For some managers, security concerns grow with the complexity of hybrid cloud
Security is still a barrier to adopting a hybrid cloud architecture, with specific concerns including increased complexity, difficulty instituting security controls and a clear need for more assessment tools.
As hybrid cloud environments take hold in healthcare and other sectors, security is becoming a top priority, but a new report finds many stakeholders are still choosing to address these concerns with separate tools for cloud and on-site, rather than a combined “best of suite” offering.
The report, from Santa Clara-based Cavirin Systems, polled more than 250 hybrid cloud security leaders and found that 81 percent of organizations currently deploy a hybrid or multi-cloud strategy, with 11 percent only going on-premise and 8 percent with one cloud provider.
As for what hybrid cloud security means to those polled, more than two thirds said it means verification that their public account is secure and confirmation that workloads in the cloud, such as VMs and container instances, are secure. More than half said it means ensuring all sensitive data is out of the cloud.

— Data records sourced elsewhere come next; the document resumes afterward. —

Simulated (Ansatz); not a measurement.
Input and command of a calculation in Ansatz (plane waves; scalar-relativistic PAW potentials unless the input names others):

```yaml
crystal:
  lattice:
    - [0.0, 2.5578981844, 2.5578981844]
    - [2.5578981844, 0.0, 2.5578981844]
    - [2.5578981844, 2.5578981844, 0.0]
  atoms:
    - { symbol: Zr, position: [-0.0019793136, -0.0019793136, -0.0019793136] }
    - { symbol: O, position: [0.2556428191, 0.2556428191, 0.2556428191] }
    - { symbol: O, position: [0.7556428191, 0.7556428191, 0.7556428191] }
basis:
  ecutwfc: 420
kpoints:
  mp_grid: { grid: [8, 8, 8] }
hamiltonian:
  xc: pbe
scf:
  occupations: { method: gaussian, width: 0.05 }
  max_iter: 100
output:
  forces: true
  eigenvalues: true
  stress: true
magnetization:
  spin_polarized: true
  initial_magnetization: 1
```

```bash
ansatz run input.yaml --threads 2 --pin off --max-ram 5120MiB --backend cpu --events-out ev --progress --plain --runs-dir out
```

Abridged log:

The most popular form of hybrid cloud security architecture is separate best of breed tools for both on-premise and cloud, cited by more than 60 percent of respondents. Slightly more than half said they used a best in suite tool, meaning a single tool spanning on-premise and cloud. More than a third said they use a cloud access security broker (CASB) tool for their hybrid security management, while one in five are using a dedicated container security tool.
When looking at the overall state of health, only one respondent was willing to admit their cybersecurity posture needed ‘immediate help,’ while more than half said their outlook was healthy, with 22 percent saying their posture was impenetrable.